Meta is Pulling the Plug on Native Checkout
TL;DR
Meta is ending in-app checkout on Facebook and Instagram by August 2025, meaning all purchases will now happen on your own website.
Big shifts are coming to how people shop on Facebook and Instagram — and if you’ve been running your business through Meta Shops, this one’s for you.
Starting June 2025, Meta will officially end native checkout, meaning customers will no longer be able to complete purchases directly inside Facebook or Instagram. Instead, they’ll click through to your website to finish checkout.
Translation? You’re about to get your customers back.
But it also means you’ll need to make sure your e-commerce setup is ready to handle the extra traffic, orders, and tracking that used to live inside Meta.
“By August 2025, all Facebook and Instagram Shops will finish migrating to external checkout. Your products will still show up in Shops — but the moment someone taps “Buy,” they’ll be redirected to your website to complete the purchase.”
What’s Changing (and When)
By August 2025, all Facebook and Instagram Shops will finish migrating to external checkout. Your products will still show up in Shops — but the moment someone taps “Buy,” they’ll be redirected to your website to complete the purchase.
It’s a full reversal of Meta’s 2023 rule that forced businesses to use in-app checkout. Two years later, Meta’s decided they’re not in the ecommerce game after all — they’re back to being the discovery engine, not the store.
Why Meta’s Making the Change
Meta hasn’t dropped a detailed explainer, but the writing’s on the wall:
Ecommerce is messy. Running checkout means handling payments, taxes, refunds, returns, and customer support. That’s a lot of overhead for a company built to sell ads, not manage shipping labels.
Regulators are watching. Pulling back from transactions helps Meta look less like a marketplace monopoly and more like an ad platform.

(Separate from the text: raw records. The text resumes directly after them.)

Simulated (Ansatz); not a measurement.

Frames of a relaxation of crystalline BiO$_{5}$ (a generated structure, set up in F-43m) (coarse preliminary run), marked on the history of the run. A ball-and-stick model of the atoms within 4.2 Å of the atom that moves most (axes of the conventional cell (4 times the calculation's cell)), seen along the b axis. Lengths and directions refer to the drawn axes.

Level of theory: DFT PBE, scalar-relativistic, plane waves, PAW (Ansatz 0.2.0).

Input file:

The math wasn’t mathing. Even with billions of users, in-app checkout likely wasn’t as profitable as simply selling ad space that drives traffic to your site.
In short: it’s cleaner, cheaper, and safer for Meta to focus on what they do best — advertising — and let business owners like you own the sale.
What It Means for You
If you’ve been relying on native checkout, you’ll see major shifts in how you manage orders, payments, and ads.
No more Meta payouts. You’ll handle payments directly through your ecommerce platform.
No order management in Commerce Manager. Fulfillment, refunds, and returns all happen in your own system.
Customer communication moves. Order-related messages will need to happen through your website or DMs (Messenger/Instagram Direct).
In other words, your website just became mission-critical.
Your Prep Checklist
Here’s what to do now to stay ahead of the curve:
Optimize your website checkout.
Add guest checkout, trust badges, and express pay options.
Update your shipping + returns.
All logistics now run through you — make your policies clear and visible.
Tighten your ad strategy.
Since users will need an extra click to purchase, your creative needs to build more trust and urgency upfront.
The Bigger Picture: What This Says About Social Commerce
Meta’s pivot is a reminder that social platforms can change their minds fast.
This is your cue to stop building your business on social media and start using social for your business.
Own your customer data. Own your checkout. Own your future.
Because when the next platform update happens (and it will), you’ll already be ready to pivot confidently.